While Liverpool may have stopped their recent rot by defeating Manchester City at a raucous Anfield at the weekend, questions remain about their ability to challenge for the major honours this season.

To this end, the Reds are now priced at an average of 20/1 to win their second EPL title under the stewardship of Jurgen Klopp, with the current GGpoker welcome codes potentially affording you access to superior returns over time.

Trent Alexander-Arnold has been key to Liverpool’s successes in recent years, but he’s also central to the clubs’ trials and tribulations this season. So, has the time come to adapt Trent’s role at Anfield? Let’s get into it!

How Liverpool’s Issues Have Altered Trent’s Role

In many ways, Alexander-Arnold is the epitome of the modern fullback, operating relatively high up the pitch and emerging as a uniquely creative force in the Liverpool side.

In previous seasons, Liverpool’s three-man midfield included energetic players like Jordan Henderson and Georginio Wijnaldum in the widest positions, enabling them to cover for Trent and Andy Robertson as they marauded up the pitch.

This season, however, the Reds have undergone something of a tactical evolution. This has much to do with an aging and ever-changing midfield, along with the departure of Sadio Mane and the integration of Luis Diaz and new signing Darwin Nunez in attack.

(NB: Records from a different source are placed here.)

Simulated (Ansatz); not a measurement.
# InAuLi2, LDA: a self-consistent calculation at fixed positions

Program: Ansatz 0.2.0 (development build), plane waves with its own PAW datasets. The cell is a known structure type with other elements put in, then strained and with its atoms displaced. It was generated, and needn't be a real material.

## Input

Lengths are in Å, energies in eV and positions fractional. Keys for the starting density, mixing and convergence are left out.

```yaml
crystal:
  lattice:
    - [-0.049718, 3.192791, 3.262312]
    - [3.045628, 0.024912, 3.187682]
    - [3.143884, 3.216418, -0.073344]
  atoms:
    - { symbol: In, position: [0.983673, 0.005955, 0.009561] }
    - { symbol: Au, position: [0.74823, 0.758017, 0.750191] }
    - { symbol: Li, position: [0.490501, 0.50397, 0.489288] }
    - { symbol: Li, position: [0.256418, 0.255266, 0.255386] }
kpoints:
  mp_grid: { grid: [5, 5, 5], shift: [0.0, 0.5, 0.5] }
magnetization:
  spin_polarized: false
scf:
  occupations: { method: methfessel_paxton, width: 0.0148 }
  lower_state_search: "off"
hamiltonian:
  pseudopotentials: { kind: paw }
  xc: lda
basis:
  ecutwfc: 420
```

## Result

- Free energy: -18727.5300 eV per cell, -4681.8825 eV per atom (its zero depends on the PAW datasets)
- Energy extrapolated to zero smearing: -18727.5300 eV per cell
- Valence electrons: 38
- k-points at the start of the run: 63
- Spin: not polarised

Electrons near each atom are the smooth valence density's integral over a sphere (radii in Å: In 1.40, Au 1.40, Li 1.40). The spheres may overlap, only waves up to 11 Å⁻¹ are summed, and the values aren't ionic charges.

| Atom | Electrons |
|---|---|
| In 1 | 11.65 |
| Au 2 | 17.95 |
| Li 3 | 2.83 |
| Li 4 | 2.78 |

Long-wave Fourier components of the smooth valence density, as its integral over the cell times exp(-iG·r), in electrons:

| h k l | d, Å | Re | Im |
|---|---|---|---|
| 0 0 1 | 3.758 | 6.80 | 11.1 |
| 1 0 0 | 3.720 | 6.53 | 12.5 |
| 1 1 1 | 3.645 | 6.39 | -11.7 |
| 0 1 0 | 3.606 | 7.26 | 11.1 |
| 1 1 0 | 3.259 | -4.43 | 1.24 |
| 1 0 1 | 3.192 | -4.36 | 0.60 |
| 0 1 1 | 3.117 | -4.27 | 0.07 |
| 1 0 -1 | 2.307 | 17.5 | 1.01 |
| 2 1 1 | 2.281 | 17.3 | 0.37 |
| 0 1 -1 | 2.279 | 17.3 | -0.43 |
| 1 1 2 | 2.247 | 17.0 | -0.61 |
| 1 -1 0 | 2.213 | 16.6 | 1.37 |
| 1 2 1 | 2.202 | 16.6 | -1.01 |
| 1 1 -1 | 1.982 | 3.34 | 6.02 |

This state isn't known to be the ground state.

When it comes to the former, the advancing ages of Henderson and James Milner have precipitated a significant sea change in midfield, which is now populated by more technical players like Thiago, Fabinho and Harvey Elliott.

This has left considerably less cover for Alexander-Arnold and Robertson during transitions, while Diaz and Nunez are more rigid in their positioning and a little less effective in the forward press.

Similarly, Diaz often adopts a much wider starting position that Mane, while Mohamed Salah has followed suit this season and forced Trent to naturally adopt a more central (albeit typically advanced) role a times.

Building From a More Rigid 4-4-2 Shape

Ahead of the recent UCL home game against Rangers, however, Klopp adopted a more rigid 4-2-3-1 shape, which became a classic 4-4-2 when out of position and featured two holding midfielders alongside four attackers.

Because of this, Trent was asked to play a more traditional right back role, playing noticeably deeper and maintaining a position much closer to his defensive teammates. In this respect, he played an important support role and was often the spare man in possession, although his ability to create chances was impaired considerably.

This hints at a change of role for the talented fullback, especially as Klopp looks to stabilise his side in the short-term. But is it the right change in role, and does it suit Trent’s attacking attributes?

While Trent can defend superbly one-on-one and is much better positionally when he’s asked to play primarily as a defensive fullback, it’s hard to ignore his attacking output through the years.

For example, he has made 171 EPL appearances since his debut in 2016, scoring 11 goals and providing an impressive 45 assists. This equates to one goal involvement every three games or so on average, which is quite incredible for an ostensibly defensive player.

In terms of big chances created, Alexander-Arnold has 66 to his name in the EPL since his debut.

To provide context, this is the 12th highest such value since such statistics started to be collated at the beginning of the 2010/11 season, with Trent registering more big chances than Wayne Rooney, former teammate Mane and even Arsenal’s assist king himself Mesut Ozil during his relatively short career.

TAA also averages 59.91 passes per match across his EPL career, highlighting his innate ability to dictate play and showcase an enviable range of passing.

The Last Word

Ultimately, these statistics suggest that Trent would be better deployed permanently in a more advanced role, perhaps as the right-sided midfielder in a central three.

Here, he would have a license to get on the ball and dictate play centrally, while also being allowed to break freely into the final third without leaving the defence overly exposed in wide areas.

It seems inevitable that he’ll evolve into such a role in the future, although now arguably the ideal time to encourage Alexander-Arnold to make such a leap as Liverpool undergo a transitional phase.

For now, however, it appears as though Klopp will focus on playing Trent in a more orthodox full back role, as he looks to get back to basics and make his side considerably harder to play against.